On the seventh day, God created Sunday newspapers, so he would have something to read while he rested. Big interviews, trenchant think pieces, Mrs Mills. And as he was not immune to Schadenfreude, a spot of Liam Fay.
On that special day, people would almost certainly want a very different kind of publication, with features that gave them pause for thought – such as those anatomically unlikely bodies in Sunday Independent Life magazine for example.
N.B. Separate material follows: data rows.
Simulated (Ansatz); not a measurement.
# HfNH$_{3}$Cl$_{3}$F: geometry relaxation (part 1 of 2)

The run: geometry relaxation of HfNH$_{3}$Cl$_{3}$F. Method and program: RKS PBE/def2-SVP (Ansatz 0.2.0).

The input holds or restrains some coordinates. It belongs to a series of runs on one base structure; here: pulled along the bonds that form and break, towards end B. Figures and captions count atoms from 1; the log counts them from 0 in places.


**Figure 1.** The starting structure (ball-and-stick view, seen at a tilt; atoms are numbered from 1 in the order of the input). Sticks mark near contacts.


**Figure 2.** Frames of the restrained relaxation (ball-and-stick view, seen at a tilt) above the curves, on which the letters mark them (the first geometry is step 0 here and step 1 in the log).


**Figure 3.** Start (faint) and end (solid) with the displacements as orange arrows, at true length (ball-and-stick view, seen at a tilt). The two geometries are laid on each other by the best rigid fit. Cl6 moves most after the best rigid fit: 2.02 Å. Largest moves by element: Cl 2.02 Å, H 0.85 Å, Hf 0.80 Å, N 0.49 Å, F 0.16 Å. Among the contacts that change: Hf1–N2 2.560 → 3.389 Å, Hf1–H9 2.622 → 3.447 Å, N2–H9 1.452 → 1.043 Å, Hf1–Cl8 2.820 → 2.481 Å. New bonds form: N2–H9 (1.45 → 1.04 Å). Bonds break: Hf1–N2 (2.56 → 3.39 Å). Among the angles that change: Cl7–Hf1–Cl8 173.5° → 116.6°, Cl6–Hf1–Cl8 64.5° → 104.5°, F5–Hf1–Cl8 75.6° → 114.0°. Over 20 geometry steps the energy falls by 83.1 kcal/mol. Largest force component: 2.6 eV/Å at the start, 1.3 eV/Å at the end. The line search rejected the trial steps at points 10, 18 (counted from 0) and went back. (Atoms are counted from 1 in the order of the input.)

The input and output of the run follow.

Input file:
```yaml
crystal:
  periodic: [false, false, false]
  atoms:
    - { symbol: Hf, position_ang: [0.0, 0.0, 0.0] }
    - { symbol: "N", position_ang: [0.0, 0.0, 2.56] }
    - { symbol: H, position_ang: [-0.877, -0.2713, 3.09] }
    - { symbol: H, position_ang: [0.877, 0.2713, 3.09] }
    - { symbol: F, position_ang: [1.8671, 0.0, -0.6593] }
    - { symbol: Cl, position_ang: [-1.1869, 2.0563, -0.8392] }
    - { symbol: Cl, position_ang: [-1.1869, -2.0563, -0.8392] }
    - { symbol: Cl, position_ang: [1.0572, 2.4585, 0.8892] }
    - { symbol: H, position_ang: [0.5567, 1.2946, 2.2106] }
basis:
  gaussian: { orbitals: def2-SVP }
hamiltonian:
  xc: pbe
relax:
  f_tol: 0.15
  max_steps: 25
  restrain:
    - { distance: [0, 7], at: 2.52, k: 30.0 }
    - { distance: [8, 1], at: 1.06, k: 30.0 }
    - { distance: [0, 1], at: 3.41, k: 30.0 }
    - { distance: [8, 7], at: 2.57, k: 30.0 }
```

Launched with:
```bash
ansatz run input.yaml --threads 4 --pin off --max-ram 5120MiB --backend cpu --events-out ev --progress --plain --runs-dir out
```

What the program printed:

The concept of a supplement- stuffed Sunday newspaper is based on the premise that people have more time to turn pages on a Sunday. Notwithstanding changes in work patterns, it’s a premise that largely holds true. Yet the circulation of Sunday titles in Ireland has fallen 30 per cent in the past five years, a (marginally) worse performance than that of the daily market.
Those cover prices add up. Readers who used to buy two or three titles now appear to be making do with one. The closure of the Sunday Tribune exacerbated this trend to the point that many purchasers at the so-called quality end of the market appear to have taken the old advertising slogan "The Sunday Times is The Sunday Papers" to heart.
Now one little phrase – “seven-day operation” – is threatening to undermine the tradition of keeping Sunday titles as a distinct brand from their daily stablemates.
As might have been expected, Rupert Murdoch was one of the first to see the merits. Long before the News of the World said "Thank You and Goodbye" there were rumours of a plan for a Sunday Sun , with a seven-day production roster, a single advertising sales team and all the cost efficiencies this entails.
The Sun on Sunday was still fresh on the newsstands when Trinity Mirror sacked the editors of the Daily Mirror and the Sunday Mirror , merged the titles and got the bloke from The People in to oversee them both. Reports abound of similar mergers for The Times and The Sunday Times , the Independent and the Independent on Sunday and the Daily Telegraph and the Sunday Telegraph .
"Seven-day operation" has at least crossed the lips of executives at Independent News and Media. Irish Independent editor Stephen Rae recently dangled the phrase at a conference, though it was words attributed to INM non-executive director Lucy Gaffney – about "thinking the unthinkable, which is merging newsrooms" – that were quoted back to INM management by worried National Union of Journalists representatives at a meeting last week.
The INM executives present, Michael Denieffe and Declan Carlyle, assured the NUJ that though the Sunday Independent would now be produced on the same floor as the Irish Independent and the Herald , the three titles would remain separate, with just some pooling of production resources between the two dailies.
The identity of each title would be protected, INM management assured, though given that the advertised editor-in- chief position will have the power to direct all three editors, the NUJ reps – perhaps conscious of the Anne Harris in the
room – naturally pointed out that this newly-created supervisor role could have serious consequences for the editorial independence of each title.
Sunday titles, not least the Harris-edited Sindo , made a virtue of "lean-back" entertainment in the days before the term "lean-back" was coined. In theory, this should make them less vulnerable to the competitive frenzy of the fast-twitch online news era than their daily counterparts.
That the Sindo is still the biggest seller in the market, with a circulation of 237,000 at the last count, attests to both the strength of its excitable, confrontational personality and the resilience of the Sunday reading model (although the sorrows of the Sunday Business Post tell a different story).
Sundays still lose out in the migration to digital for two reasons. Firstly, there is the fallacy of maintaining a Sunday web presence on a standalone basis. A Sunday Independent.ie URL would be ridiculous, as its stories would be left sitting there all week, so instead they are subsumed within Independent.ie. Guardian News and Media group clocked this five years ago, and “Observer” is now just one of 29 tabs on the site’s main navigation bar.
Secondly, daily titles are responding to online news competition by becoming more like Sunday titles, with great big dollops of analysis and “colour”. This inevitably dilutes the impact of the traditional Sunday offer.
It’s not quite the case that every day is like Sunday now, but Saturdays are making a stab at coming close.